IBI conducts more individual based programs in more cities than any other firm. Last year alone (2013) we held over 1200 sessions worldwide for more than 4000 live training hours; moreover, our bankers/instructors possess a combined 172 years of I-banking and/or PE experience.


The role of equity research is to provide information to the market. An efficient market relies on information: a lack of information creates inefficiencies that result in stocks being misrepresented (over or undervalued). Analysts use their expertise and spend countless hours analyzing a stock, its industry and peer group to provide earnings and valuation estimates. Equity research is valuable because it fills information gaps so that each individual investor does not need to analyze every stock.

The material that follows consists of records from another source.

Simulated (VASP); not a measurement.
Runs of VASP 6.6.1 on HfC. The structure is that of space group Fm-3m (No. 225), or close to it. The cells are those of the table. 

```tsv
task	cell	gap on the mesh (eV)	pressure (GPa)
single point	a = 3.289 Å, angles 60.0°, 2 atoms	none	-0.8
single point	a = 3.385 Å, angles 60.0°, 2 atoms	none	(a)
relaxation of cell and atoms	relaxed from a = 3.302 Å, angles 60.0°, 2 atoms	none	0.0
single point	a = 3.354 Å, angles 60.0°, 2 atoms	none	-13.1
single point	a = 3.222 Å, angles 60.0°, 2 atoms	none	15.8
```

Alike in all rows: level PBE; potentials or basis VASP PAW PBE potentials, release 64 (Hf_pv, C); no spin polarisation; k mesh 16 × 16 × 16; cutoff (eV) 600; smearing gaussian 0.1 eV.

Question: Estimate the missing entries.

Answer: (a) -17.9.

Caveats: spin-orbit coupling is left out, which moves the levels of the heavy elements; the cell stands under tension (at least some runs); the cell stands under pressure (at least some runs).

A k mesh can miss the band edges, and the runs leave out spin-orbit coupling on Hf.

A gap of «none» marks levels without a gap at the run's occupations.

Equity research analysts conduct financial statement analysis and build financial models to derive a company's proper valuation. Ideally, research analysts must be as objective as possible, however different market, economic, and political influences can adversely affect equity research.


In every bull market there are excesses that become apparent only in the bear market that follows. Each age has its mania that distorts the normal functioning of the market. Hedge Funds, Private Equity Funds, and Investment Banks can all get caught up in the excitement. In the rush to make money, rationality is the first casualty. Investors rush to jump on the bandwagon and the market over-allocates capital to the "hot" sector(s). The most recent examples being technology, web-based grocery companies, online pet stores and fiber-optic capacity. This herd mentality is the reason why bull markets have funded so many "me-too" ideas throughout history. When this happens, sound fundamental Equity Research is almost ignored.


To discuss the role of equity research in today's market, we need to differentiate between Wall Street equity research and other equity research. Wall Street equity research is provided by the major brokerage firms and investment banks (both on and off Wall Street). Other equity research is produced by independent equity research firms and small boutique brokerage firms, and boutique investment banks.

This differentiation is important. First, Wall Street equity research has become focused on big cap, very liquid stocks and ignores the majority (over 60%) of publicly-traded stocks. This myopic focus on a small number of stocks is the result of deregulation and industry consolidation. In order to remain profitable, Wall Street firms including bulge bracket investment banks have focused on big-cap stocks to generate highly lucrative investment banking deals and trading profits.

Those companies that are likely to provide the equity research firms with a sizable investment banking deals are the stocks that are determined worth being followed by the market. The stock's long-term investment potential is secondary. The second reason to distinguish Wall Street from other equity research is that most of the blame for the excesses of the last bull market is placed on Wall Street.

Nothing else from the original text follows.